Project Description

Song of Justice

This artistic creation seeks to provide a welcoming presence to visitors from all over the world to Lake Junaluska Conference and Retreat Center and to Haywood County. This building, the Bethea Welcome Center, is named for Bishop Joseph and Mrs. Shirley Bethea. Bishop Bethea was the first African American Bishop in the Southeastern Jurisdiction of the United Methodist Church. The black cultural traditions in our churches emphasize musical arts more than visual arts. This work is a bridge between the two artistic expressions. It uses vintage organ pipes wrapped in a variety of ethnic fabrics as well as typical colors and patterns of those groups.

Pipes representing the four ethnic groups most present in Western North Carolina—African American, American Indian, Latino, and European Settlers—are given primary emphasis. Colors and patterns representing East Asian and Middle Eastern cultures are also present. These groups are intended to symbolically represent all peoples.

Each pipe is a story in itself. Many people have generously given their treasured textiles as well as the organ pipes themselves to help bring this artistic manifestation to reality. De-commissioned organ pipes came from all over the region. The original churches from which the pipes came are for the most part not known. An organ enthusiast, an organ repairer, and others contributed their “orphan” pipes. Two pipes came from a past restoration of the organ in Duke University Chapel. Except for cleaning and painting, the pipes are presented in the somewhat distressed condition in which they were received.
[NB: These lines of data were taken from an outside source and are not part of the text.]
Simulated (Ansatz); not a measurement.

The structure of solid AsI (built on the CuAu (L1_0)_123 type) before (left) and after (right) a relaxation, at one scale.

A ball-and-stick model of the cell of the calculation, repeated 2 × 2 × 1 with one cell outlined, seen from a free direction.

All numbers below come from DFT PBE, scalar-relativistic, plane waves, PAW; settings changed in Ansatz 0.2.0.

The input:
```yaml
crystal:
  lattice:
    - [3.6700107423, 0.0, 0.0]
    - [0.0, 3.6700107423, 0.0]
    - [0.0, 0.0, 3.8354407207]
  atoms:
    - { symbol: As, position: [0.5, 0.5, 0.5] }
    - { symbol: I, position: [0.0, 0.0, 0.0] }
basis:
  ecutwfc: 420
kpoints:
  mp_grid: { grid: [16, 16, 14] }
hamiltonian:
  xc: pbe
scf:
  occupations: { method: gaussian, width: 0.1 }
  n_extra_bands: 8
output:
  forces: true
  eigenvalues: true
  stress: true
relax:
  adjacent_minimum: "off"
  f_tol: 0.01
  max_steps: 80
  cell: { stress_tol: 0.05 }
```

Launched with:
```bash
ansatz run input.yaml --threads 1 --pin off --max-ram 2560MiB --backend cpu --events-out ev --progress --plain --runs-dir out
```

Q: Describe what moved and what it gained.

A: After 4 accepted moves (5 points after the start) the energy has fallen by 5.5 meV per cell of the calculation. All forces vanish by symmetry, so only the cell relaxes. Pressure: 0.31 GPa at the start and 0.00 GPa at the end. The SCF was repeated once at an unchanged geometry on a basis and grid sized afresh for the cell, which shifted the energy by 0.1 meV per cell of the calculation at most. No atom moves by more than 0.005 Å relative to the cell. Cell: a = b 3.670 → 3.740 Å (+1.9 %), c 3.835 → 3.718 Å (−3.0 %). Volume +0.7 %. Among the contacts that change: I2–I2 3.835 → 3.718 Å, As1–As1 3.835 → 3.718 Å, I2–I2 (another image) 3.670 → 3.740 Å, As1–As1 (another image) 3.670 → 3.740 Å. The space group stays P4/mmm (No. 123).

The pipes are dressed with kente cloth from Ghana, batik from Zaire, African mud cloth, an antique weaving from Mexico, Guatamalan stoles, authentic Japanese cottons, silk from a Korean wedding dress and many other interesting textiles. Among the handcrafted materials are a large piece of Cherokee beading as well as cross-stitching from the Palestinian West Bank, presented against “Damascus silk.” European settlers are represented by the official North and South Carolina tartan, Ancient Boyd and other tartans as well as patchwork. Details and photos of some of these textiles can be found in the Book of Thanks in the Welcome Center. 24’ x 10’   2007

Song of Justice and other art in the Welcome Center were underwritten by a generous gift by Bobby Ray Hicks in memory of his wife, Jill Rosenau Hicks. The rose on the pipe that is to the right of the center set is in honor of her family name.


May this work and this place bless all with

the orange of compassion

the blue of empathy

the green of peace

the gold and red of joy

and the white, yellow and black of inspiration.